Globally, May was 1.13 degrees (0.63 degrees Celsius) above average compared with average May temperatures from 1981-2010, beating the previous record set in 2016. The past 12-month period (June 2019 through May 2020) was close to 1.3 degrees (0.7 Celsius) above average, matching the warmest 12-month period that was set during October 2015 through September 2016.
This is significant because 2016 was the warmest calendar year on record, boosted to the No. 1 spot by both human-caused global warming and a strong El Niño event in the tropical Pacific Ocean. Such events, which feature above-average sea surface temperatures and altered weather patterns across large parts of the globe, are associated with temporary increases in global average temperatures.

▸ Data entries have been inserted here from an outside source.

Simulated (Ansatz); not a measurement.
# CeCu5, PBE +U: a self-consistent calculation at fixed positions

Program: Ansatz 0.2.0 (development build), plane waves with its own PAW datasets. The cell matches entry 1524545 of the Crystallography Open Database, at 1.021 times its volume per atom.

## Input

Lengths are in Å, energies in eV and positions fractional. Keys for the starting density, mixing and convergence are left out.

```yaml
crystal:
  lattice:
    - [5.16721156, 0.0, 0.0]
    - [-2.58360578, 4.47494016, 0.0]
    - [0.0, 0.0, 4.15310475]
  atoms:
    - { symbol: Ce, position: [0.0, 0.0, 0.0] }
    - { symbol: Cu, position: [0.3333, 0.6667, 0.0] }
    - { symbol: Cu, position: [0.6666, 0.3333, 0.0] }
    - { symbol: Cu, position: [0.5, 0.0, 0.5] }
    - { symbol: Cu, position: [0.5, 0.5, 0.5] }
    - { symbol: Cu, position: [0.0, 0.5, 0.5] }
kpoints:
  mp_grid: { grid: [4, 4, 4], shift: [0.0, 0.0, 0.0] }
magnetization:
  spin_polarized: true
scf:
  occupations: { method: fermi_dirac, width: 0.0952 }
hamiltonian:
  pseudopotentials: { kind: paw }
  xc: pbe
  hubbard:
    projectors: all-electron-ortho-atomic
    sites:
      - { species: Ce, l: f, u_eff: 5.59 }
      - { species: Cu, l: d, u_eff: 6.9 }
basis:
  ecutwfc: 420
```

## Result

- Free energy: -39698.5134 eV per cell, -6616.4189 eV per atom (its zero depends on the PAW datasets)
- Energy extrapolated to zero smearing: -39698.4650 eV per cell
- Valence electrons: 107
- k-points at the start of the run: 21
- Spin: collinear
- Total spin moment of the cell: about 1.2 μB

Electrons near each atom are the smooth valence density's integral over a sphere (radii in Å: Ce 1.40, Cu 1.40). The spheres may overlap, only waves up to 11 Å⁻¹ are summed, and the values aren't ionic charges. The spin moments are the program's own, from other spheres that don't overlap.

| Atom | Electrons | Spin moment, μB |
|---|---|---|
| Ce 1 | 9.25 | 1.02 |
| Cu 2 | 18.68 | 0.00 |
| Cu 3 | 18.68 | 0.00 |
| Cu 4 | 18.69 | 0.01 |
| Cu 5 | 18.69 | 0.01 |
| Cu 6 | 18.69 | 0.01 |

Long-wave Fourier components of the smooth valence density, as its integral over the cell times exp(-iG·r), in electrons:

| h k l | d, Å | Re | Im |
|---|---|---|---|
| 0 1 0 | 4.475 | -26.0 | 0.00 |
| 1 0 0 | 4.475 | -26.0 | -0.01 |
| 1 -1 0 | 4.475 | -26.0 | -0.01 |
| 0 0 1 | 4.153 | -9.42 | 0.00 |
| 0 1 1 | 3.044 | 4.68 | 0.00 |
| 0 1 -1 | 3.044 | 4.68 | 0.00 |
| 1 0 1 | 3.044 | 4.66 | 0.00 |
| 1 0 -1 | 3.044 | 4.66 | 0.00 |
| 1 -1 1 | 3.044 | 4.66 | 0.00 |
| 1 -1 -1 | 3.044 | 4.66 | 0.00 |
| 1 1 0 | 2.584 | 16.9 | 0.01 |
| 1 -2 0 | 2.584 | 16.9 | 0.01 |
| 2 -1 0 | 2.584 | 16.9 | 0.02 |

Copernicus reports that the 12-month period is about 2.3 degrees (1.3 Celsius) above preindustrial temperatures, which is of importance to policymakers who are working to limit global warming to well below 3.6 degrees (2 Celsius) above the preindustrial average, with an aspirational goal of holding warming to 2.7 degrees (1.5 Celsius) above preindustrial levels. Scientists have shown that steep and urgent emissions cuts would be required to meet both of these goals.
The regions of the globe that were most above average during May include the areas you’d expect to be cold, even at that time of year, namely Siberia, Alaska and Antarctica. In Siberia, average temperatures were up to 18 degrees (10 Celsius) above typical values for the month, which have been associated with melting snow and ice cover, “zombie wildfires” that may have reignited from the last fire season after a winter spent burning in peatlands below ground, as well as thawing permafrost that may have contributed to a recent oil spill.
Other areas, such as Australia, were unusually cool for the month.
Copernicus uses a technique involving the reconstruction of global weather called reanalysis, which in the past few years grew sophisticated and accurate enough to use to track global climate conditions in near-real-time.
Projections from the National Oceanic and Atmospheric Administration as well as NASA show that the odds favor 2020 setting a new global annual temperature record, beating 2016. However, a periodic cooling in the waters in the tropical Pacific, known as La Niña, could drop it back to a top three warmest year.
Carbon dioxide record
Illustrating the challenges facing the world to limit the severity of global warming, carbon dioxide levels at the Mauna Loa Observatory in Hawaii hit a record high during May, registering a level of 414.7 parts per million.
That’s the most carbon dioxide that’s been in the atmosphere in about 3 million years, back when early human ancestors were beginning to emerge in Africa and sea levels were at least 50 to 80 feet higher than they are now.
Insight into our future comes from paleoclimate evidence about that period, known as the Pliocene epoch, as well as others. The unsettling findings show that there was little to no ice on Greenland at the time of the Pliocene, and a drastically reduced Antarctic Ice Sheet as well.
These conditions were associated with carbon dioxide levels at the time and indicate where our current climate may be headed, though the source of the carbon emissions back then were natural, and not added by human activities as they are now.